Current Research Projects
Commercial/proprietary research projects
- Fertiliser formulation involving coating technology for better delivery of micronutrients
- Isotopic (radioactive and stable) and spectroscopic evaluations of macro- and micronutrient
- Phosphorus and sulfur nutrition
- Potash fertilisers
- Agronomy field trials
Fertiliser use efficiency in dryland cropping
A range of stable and radioisotopic methods are being used to investigate dissolution, diffusion, availability, and reaction products of phosphorus and micronutrient fertilisers in soils. These techniques are complementary and are being used to obtain a clear picture of how P and micronutrient fertilisers behave in different soils subjected to different soil water potentials and variations in potential (eg. wetting and drying cycles), and their influence on plant nutrient uptake.
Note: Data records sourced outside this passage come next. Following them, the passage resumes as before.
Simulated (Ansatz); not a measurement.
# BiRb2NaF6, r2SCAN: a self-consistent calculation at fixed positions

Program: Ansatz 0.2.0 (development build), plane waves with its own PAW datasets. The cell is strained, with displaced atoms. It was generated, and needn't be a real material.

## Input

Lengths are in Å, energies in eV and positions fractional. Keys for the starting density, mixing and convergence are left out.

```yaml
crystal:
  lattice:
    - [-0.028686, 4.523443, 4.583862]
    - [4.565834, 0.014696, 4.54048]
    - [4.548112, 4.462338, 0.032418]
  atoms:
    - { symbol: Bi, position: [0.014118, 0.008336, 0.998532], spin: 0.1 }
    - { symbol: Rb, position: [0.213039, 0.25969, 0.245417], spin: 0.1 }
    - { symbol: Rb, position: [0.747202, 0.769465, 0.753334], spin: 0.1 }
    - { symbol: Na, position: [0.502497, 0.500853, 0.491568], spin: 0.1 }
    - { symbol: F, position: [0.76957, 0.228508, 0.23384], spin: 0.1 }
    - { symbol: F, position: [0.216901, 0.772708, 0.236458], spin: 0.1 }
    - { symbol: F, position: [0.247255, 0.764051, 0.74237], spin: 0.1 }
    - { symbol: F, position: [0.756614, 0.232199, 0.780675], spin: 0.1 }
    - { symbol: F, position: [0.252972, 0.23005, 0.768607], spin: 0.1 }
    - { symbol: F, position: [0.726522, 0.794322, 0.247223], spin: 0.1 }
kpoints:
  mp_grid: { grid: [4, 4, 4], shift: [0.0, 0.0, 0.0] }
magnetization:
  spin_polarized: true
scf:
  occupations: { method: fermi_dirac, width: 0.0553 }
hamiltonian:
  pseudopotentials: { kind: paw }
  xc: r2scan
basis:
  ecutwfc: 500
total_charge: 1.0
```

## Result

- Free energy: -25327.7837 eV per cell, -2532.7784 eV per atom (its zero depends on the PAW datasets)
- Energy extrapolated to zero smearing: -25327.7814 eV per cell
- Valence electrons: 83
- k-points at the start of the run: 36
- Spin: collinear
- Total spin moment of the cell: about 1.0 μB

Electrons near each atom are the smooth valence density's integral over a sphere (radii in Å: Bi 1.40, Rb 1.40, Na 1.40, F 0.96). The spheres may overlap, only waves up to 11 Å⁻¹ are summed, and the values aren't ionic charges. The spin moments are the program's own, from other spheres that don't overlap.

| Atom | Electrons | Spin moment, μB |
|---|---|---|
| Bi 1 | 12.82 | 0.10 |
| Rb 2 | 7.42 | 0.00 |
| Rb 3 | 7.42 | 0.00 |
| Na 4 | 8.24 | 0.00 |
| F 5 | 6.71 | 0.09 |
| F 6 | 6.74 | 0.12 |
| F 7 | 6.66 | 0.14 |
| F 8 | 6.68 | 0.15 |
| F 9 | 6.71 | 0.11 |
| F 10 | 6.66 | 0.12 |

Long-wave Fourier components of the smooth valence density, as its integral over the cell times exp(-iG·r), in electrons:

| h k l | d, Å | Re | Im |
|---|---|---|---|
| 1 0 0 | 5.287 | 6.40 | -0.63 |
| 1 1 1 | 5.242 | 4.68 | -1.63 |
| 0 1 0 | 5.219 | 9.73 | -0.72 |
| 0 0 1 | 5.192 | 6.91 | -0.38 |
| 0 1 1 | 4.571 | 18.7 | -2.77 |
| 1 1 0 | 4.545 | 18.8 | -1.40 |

Developing chemical methods to mobilise fixed nutrients in cropping soils
This project aims to increase the efficiency of use of applied fertiliser P, through improving crop access to soil P reserves, or minimising the fixation of added fertiliser nutrients. Success in achieving this outcome will be measured by the ability of crops to access a larger amont of accumulated soil P reserves, thus reducing the need for fertiliser inputs,or improvements in crop acquisition of added fertiliser P.
Improving nitrogen and phosphorus management in south-east Australian cropping systems
This project aims to increase the economic effectiveness of nutrient inputs in cropping systems of south-eastern Australia by developing an improved understanding of key factors (abiotic and biotic) regulating the supply and utilisation of nitrogen and phosphorus by crops. This information will provide the foundation for better predictions of fertiliser requirements as well as contributing to the development of management strategies designed to increase the efficiency with which nutrients are used in cropping systems.